In the egg industry, the sex of day-old chicks is determined at the hatchery. Sexing chicks (determining whether they are a hen or a rooster) requires considerable skill and is done at this very early stage to determine their fate.
If strong and healthy, the female chicks remain in the hatchery, they are grown to a suitable size and then transferred to a laying facility — which could be a caged, free-range or barn set up. Male chicks are considered an unwanted byproduct of egg production and are killed and disposed of shortly after birth.
Male chicks are killed for two reasons: they cannot lay eggs and they are not suitable for chicken-meat production. This is because layer hens — and therefore their chicks — are a different breed of poultry to chickens that are bred and raised for meat production. Layer hens are bred to produce eggs whereas meat chickens are bred to grow large breast muscle and legs.
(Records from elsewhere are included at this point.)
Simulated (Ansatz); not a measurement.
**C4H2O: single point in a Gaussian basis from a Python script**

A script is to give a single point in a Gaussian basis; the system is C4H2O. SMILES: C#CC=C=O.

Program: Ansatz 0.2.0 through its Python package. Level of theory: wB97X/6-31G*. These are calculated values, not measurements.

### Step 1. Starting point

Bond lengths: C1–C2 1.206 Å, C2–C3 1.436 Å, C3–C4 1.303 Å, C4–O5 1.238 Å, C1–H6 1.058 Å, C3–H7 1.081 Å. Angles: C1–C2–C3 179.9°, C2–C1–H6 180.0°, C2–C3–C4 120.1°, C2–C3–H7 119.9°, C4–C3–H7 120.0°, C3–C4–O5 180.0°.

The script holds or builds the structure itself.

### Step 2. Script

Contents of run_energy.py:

Chick hatcheries breed one or the other type of chick depending on which poultry industry they supply — egg or meat. At the layer-hen hatcheries supplying the egg industry with layer hens, the eggs are developed in industrial incubators. Once hatched, the newborn chicks pass down a production line to be sexed and sorted. Sick or weak female chicks and all male chicks are separated from the healthy female chicks and then killed.
The Model Code of Practice for the Welfare of Animals: Domestic Poultry states that all culled or surplus newly hatched chicks that are destined for disposal must be treated as humanely as those that will be retained or sold. They must be destroyed promptly by a recommended humane method such as carbon dioxide gassing or quick maceration. Chicks must then be carefully inspected to ensure they are all are dead.
Quick maceration ensures the chick is killed within a second and, if carried out effectively and competently, this method may be considered more humane than gassing with high concentrations of carbon dioxide. Gassing results in gasping and head shaking and, depending on the mixture of gases used, it may take up to two minutes for the chick to die.
The RSPCA continues to urge the egg industry to invest in alternatives that avoid the potential for pain and suffering with current killing methods of male chicks. For example, research into alternatives to allow chick sex to be determined in the early egg incubation phase should be urgently progressed.